Tuesday, February 03, 2009

Stuff: "Hollywood, I await my royalty checks."

Despite putting in long hours down at the Dream Factory, Hollywood filmmaking is in a creative rut. This is especially true of the fright fringe. American horror is about to head into a "get off my lawn" senior moment, flooding the market with remakes of mediocre slashers, ensuring that horror fans born after 1968 will have about as much fun in theaters in 2009 as they would at their older sister's 40 year high school reunion.

Big Sister: “You didn’t know Harry Warden, but he’s in orthodontic technology marketing now and lives in Colorado Springs now! Isn’t that great!”

Horror Fan Born After 1968: “Um, hi. You’re, um, that Bloody Valentine guy?”

Harry Warden: “Hah, yeah. Back in another lifetime. Developed some knee problems. No more stalking. But you move on. I went to community college for a couple years. Got married, got a gig, got kids. What do you do? Ever considered orthodontic technology marketing? Growth field.”

What's desperately needed is a new approach.

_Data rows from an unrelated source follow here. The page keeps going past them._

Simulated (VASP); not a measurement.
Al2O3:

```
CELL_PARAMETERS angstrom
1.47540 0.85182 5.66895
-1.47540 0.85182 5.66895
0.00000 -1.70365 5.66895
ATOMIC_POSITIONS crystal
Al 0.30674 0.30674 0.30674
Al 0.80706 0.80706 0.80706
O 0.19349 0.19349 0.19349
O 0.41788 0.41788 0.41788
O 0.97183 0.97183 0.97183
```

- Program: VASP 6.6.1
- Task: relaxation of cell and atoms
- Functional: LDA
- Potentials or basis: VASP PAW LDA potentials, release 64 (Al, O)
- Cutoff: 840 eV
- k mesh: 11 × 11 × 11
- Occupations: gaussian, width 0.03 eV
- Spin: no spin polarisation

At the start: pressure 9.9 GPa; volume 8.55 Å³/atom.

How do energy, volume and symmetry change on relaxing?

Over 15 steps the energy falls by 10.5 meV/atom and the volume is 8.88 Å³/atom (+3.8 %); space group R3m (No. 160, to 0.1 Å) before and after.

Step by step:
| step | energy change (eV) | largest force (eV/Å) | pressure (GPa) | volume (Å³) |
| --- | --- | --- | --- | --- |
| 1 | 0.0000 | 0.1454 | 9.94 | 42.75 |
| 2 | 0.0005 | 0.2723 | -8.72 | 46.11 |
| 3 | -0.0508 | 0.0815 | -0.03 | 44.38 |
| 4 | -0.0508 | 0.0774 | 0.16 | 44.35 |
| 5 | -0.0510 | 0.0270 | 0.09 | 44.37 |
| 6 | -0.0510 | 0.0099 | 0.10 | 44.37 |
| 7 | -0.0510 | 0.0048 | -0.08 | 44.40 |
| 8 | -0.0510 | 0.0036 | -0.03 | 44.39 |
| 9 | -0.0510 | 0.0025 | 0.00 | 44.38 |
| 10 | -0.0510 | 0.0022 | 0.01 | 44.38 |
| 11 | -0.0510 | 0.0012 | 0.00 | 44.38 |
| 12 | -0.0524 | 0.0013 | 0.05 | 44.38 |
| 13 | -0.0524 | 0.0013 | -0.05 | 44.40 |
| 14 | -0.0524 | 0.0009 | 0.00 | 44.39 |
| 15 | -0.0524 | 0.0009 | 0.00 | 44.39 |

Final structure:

Cue Wired columnist Scott Brown and his innovative new narrative model: Brown's Ziggurat (in 4-D!)™. The new narrative paradigm for the post-Story Death Era!

From Brown's column:

Brothers and sisters, we are gathered here today to mourn the death of Story. As you may have heard, it's kaput—or, at the very least, terminally ill, wracked by videogames, wikis, recaps, talkbacks, YouTube, ADD, and the rise of a multiplatform, multipolar, mashup-media culture. Hollywood, vendor of Story in its most denatured form, is most at risk: The film industry is slowly but steadily being forced to part with quaint artifacts like the "hero's journey," Joseph Campbell's so-called Monomyth. (Which is just so ... well ... mono.) Beginnings, middles, and ends are headed for the attic, next to the box marked VCR Rewinders/Beastmaster Franchise.

Brown goes on to describe, then dismiss, the ol' reliable Freytag’s Pyramid: the traditional arch of exposition, rising action, climax, falling action, and denouement.

Instead, he proposes Brown's Ziggurat which “accounts for all the time-shredding, symmetry-defying, viewer-inclusive wackiness of New Story.”

To beta the new structure, Brown compares the old and busted Freytag version of Die Hard with the new hotness of Die Hard 2.0.

In Freytag-ese, Die Hard unfolds thusly: NYC cop John McClane arrives in LA to reunite with his estranged wife, Holly (exposition), but terrorists raid her office tower, taking everyone hostage except McClane (inciting incident), who escapes unseen and starts picking off the goons (rising action). The terrorists finally realize they're holding McClane's wife and gain the upper hand (climax), but McClane frees the other hostages (falling action), goes toe-to-toe with the terrorist chieftain, and prevails (resolution). He celebrates by making out with his wife in the back of a limo. (Awww! And ... denouement!)

A little square, no? With the snazzy Brown Ziggurat, however, Die Hard will look like this: John McClane, NYC cop, arrives in LA to reconcile with his estranged wife—but we already know all about their failing marriage from the ARG we've been obsessed with for the six months leading up to the movie's release. (McClane's potemkin Tumblr blog was especially illuminating.) With exposition rendered obsolete, we open instead on a Sprite commercial, which transitions seamlessly into furious gunplay. We don't even see McClane in the flesh, but our handsets are buzzing with his real-time thumb-tweets: "in the air duct. smelz like dead trrist in here lol." The film then rewinds to McClane Googling "terrorists" to read up on his adversaries. We then flash-cut to the baddies' POV, which we're familiar with (and sympathetic to) thanks to the addictive Xbox hit Die Hard: Hard Out There for a Terrorist. This is all part of the Action-Happening Plateau, an intensifying mass of things and stuff leading up to the Mymax™.

The Mymax is not a lame old Freytag climax but a hot Escher mess of narrative possibilities suggested by you, the audience. With a mere click of your handset (and a charge of 99 cents), you furnish a Youclusion™ to your liking. This is how McClane somehow ends up defeating terrorists—and winning American Idol—with his ultrasonic melisma. McClane and Holly then celebrate by making a sex tape. (Awww!)

2 comments:

Anonymous said...

How much different is this all from the proposed senso-film shown in "Brave New World" ?

CRwM said...

Screamin' Sassy,

The "Feelies" weren't interactive, just more immersive. You couldn't alter the plot, you just added another sense to your experience of it. This - satire aside - is more about exploding the plot and treating all the non-filmic stuff (like the Web sites and ad campaigns) as part of the movie.